Alexa: It’s 9:30 am.

Alexa’s like a smartphone. There are only a few standard apps to start with, like a calculator or a calendar. It’s on you to load it up with all the Pokemons et al. Alexa manages your schedule, tells time, has an alarm clock and can be your weather girl. You can also use it to play music from Amazon — that is if you have an account there. In “Alexa-speak,” apps are called Skills. You can install Spotify, Uber and other more or less useful Skills. If you want to use a Skill, you have to refer to it by name.

Me: Alexa, ask Spotify to play Outkast.
Alexa: Playing Outkast — So fresh, so clean.

The international complication

Right now (Q3 2016), Alexa is in the infancy stage. It is available only in the U.S. — I was lucky enough to be one of the chosen few to test this product outside the States. But looking at the tremendous resources invested in Alexa’s development, it’s not too hard to figure that Amazon is planning a global rollout, with the States simply being the first market. The Skill Store is still a work in progress, but the number of Skills available is constantly growing.

Besides servicing only locations in the U.S., Alexa’s also available only in English. So if you know English, but live in a country with a different language, you’re stuck like Chuck. You’re not going to get the weather or the time or a whole lot more.

As long as English will be the system’s sole language, Alexa’s functionalities in the context of different cultures will be seriously flawed if not to say moot. Examples? Here you go:

You won’t ask Alexa to read back a Wikipedia entry for Lech Walesa because you wouldn’t know how to pronounce Lech Walesa in English. Alexa, on the other hand, doesn’t understand Polish pronunciation.

Also, good luck playing Mariza — Meu Fado, 5Nizza — Soldat or Hechizeros Band — El Sonidito on Spotify.

Voice — consumption, not creation

Speaking is often more convenient than using your mobile or a computer, but generally, it’s much slower. Therefore, it’s really good for simple tasks. One can assume that Alexa will be used way more in consuming content than in creating it. I can’t imagine dictating an email to Alexa without being able to scan it visually as we go.

There are times, though, that for various reasons we want to keep our hands free and still do the things we normally do on our phones. For example:

  • I’m elbows-deep in flour and would like to add something to the shopping list: Alexa, add milk to my shopping list.
  • With my wife, we’re trying to figure out if we should drive or bike to work the next day: Alexa, what’s the weather for tomorrow?
  • It’s morning, and I’m making breakfast but need a heads-up on my day: Alexa, what’s my schedule for today?
  • Playing with my kids when all of a sudden it becomes critical they dance to Pharrell’s Happy: Alexa, ask Spotify to play Happy by Pharrell Williams.
  • Need to let my wife know I’ll be home late: Alexa, write this text message to Ana: “I’ll be home around 8pm. Love ya.”

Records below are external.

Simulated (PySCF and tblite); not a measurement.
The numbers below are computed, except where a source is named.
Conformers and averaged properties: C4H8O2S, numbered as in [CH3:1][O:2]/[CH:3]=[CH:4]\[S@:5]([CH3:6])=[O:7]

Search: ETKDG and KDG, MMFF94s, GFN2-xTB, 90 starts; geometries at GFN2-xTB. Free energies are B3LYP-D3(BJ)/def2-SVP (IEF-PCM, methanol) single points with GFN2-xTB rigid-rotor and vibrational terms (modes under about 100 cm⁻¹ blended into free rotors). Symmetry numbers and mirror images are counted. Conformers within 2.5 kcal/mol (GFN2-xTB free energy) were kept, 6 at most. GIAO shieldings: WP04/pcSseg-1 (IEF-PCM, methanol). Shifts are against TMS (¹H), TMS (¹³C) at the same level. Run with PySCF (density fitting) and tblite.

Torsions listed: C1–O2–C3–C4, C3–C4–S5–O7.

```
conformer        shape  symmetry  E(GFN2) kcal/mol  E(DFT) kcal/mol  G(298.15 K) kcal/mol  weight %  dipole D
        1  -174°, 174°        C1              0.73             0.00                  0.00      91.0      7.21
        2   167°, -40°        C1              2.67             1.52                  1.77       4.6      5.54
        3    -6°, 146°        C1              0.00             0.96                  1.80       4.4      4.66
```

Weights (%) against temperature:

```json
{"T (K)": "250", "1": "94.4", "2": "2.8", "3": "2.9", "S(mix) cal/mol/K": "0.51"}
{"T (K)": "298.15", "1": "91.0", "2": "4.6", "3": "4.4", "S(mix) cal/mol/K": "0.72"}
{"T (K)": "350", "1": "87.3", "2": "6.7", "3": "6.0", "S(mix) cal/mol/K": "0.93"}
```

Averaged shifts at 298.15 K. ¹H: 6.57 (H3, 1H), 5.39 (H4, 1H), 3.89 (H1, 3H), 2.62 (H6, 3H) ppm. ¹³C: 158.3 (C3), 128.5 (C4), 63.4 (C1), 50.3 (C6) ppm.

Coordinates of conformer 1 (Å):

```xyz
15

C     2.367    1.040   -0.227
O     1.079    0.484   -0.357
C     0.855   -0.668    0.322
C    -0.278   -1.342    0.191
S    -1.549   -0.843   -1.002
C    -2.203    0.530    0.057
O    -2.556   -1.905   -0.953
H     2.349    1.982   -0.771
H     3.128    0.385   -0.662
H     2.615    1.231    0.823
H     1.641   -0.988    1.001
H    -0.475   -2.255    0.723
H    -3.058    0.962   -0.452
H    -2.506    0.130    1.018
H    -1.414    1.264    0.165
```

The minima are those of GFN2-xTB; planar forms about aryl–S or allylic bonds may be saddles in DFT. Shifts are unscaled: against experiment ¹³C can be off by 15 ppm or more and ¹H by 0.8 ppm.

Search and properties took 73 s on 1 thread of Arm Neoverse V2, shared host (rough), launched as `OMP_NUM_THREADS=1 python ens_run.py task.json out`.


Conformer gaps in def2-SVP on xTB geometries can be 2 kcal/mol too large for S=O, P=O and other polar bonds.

And other rather simple tasks:

  • Turn on the radio. (Polish radio)
  • Get the latest Tok FM (local radio station) news or a briefing from The Economist.
  • Order Uber or a cab

Things I probably won’t use Alexa for:

  • Reading emails — I scan my emails more than read, and interaction here would be a nuisance. I need a screen for that, so Alexa’s out.
  • Listening to podcasts — I generally listen alone on my headset.
  • Ordering food, unless it’s something really quick and simple. I’m a bit picky when it comes to food, so I don’t really see myself listening to Alexa reading out and repeating various menus on a delivery site. It would have to be really simplified — something along the lines: Pizza, burgers, Chinese or subs? Ok, pizza. Pizza Hut, Domino’s, Papa John’s or Little Caesars? Dominos, two large pepperoni and cheese pizzas. Home or another address? Home.
  • Buying stuff. There are so few things that I buy routinely the same, so shopping would not be on Alexa’s to-do list. Imagine picking out a suit just by voice.

Voice — autosuggestions and a plethora of choices

With Alexa, you will develop a whole new appreciation for the autocomplete function on your phone and other “hinting” features on screens. You see nothing with Alexa, which makes some things really frustrating. Example: I wanted to play the Alicia Keys song about New York and was pretty sure it was called “New York State of Mind.” A visual interface would’ve gotten my error and steered me the right way in a couple of seconds. It was a bit more complicated with Alexa. After being told there is no such song, I figured to have Alexa play Alicia Keys songs until we got to the one I wanted. Luckily, after about two minutes of browsing through Alicia’s entire repertoire, I remembered the correct title.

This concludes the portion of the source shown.